The Other Side of Hope movie still of restaurateur Wikström & staff including refugee Khaled

The Other Side of Hope

Touted as a comedy, The Other Side of Hope is a melancholy work that presents a bleak view of the lot of illegal refugees in Finland. The main worth of the film is in personifying the plight of illegal refugees.

3 out of 5 stars

Review: (rolanstein)
Finland’s best-known director Aki Kaurismäki’s The Other Side of Hope is billed as a comedy, which seems incongruous for a film focusing on the desperate situation of stowaway Syrian refugee Khaled (Sherwan Haji), who must find a way to make a home in Finland despite his illegal status. Indeed, you probably have to be Finnish to get more than a smirk or two out of it (although they’re a dour lot not given to mirth, at least as depicted here).

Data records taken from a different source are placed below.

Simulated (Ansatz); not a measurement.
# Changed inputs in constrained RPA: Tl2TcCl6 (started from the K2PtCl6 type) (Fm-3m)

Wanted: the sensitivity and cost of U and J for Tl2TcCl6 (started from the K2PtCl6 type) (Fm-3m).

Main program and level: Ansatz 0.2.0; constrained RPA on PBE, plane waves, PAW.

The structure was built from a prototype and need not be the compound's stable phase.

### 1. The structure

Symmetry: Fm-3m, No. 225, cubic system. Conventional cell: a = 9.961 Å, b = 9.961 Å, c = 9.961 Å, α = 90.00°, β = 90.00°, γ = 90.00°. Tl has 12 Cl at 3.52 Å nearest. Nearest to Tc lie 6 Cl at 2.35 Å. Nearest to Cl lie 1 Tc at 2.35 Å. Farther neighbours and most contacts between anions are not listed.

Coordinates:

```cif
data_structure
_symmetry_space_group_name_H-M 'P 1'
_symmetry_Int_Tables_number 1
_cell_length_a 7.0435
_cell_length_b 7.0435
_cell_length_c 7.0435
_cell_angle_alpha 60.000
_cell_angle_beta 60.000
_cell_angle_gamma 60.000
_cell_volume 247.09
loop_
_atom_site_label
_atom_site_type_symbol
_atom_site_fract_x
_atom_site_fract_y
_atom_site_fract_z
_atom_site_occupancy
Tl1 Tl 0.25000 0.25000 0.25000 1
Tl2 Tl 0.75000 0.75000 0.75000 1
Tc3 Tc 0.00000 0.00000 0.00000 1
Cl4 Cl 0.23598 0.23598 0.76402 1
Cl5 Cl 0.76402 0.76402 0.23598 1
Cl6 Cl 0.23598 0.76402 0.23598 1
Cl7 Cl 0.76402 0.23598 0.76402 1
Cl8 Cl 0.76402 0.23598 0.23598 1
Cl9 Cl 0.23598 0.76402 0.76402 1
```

Ironically, the displaced Khaled’s rescuer and benefactor is a displaced Finn, middle-aged salesman Wikström (Sakari Kuosmanen), who has just left his wife and bought a dodgy restaurant. From rocky beginnings the two form an unlikely bond, with Khaled joining a small staff of misfits.

Actually, ‘bond’ is a bit strong. It’s more a matter of Wikström having the basic humanity to take in the homeless Khaled, who has just been beaten up by local anti-refugee thugs after going on the run from hardened immigration authorities who encounter many in his position, and simply can’t accept them all.

You wonder what it takes, though: Khaled has only his sister left (whose whereabouts are unknown), the rest of his family having been killed in an Aleppo bombing raid. Still his application to stay is rejected.

The ‘comedy’ mostly derives from the efforts of Wikström and his staff to turn a profit from the sorry restaurant. They try a few different cuisines, but there’s not a lot of culinary know-how between the lot of them, and the dishes they present to the occasional customer unlucky enough to mosey by are dismal.

You want this bunch of unsmiling underdogs to succeed, but their future – and that of the restaurant – looks bleak. There’s poignancy in their resilience and refusal to quit, even if they have no choice but to keep on keeping on. But the real poignancy is in Khaled’s quest for belonging. Don’t expect any happy endings here…or a neat resolution.

Curiously, there are musical interludes throughout, featuring songs with maudlin lyrics played by pub or street bands comprising mostly grizzled old musos who look like 60s renegades. Perhaps, like the Hendrix poster on the walls of the restaurant, the intention is to reinforce the theme of displacement.

The worth of The Other Side of Hope is not as a comedy, but in putting the viewer into the shoes of displaced refugees like Khaled. Personifed like this, who but a heartless prick (or a politician – oh, wait) could be unmoved by those in such a plight?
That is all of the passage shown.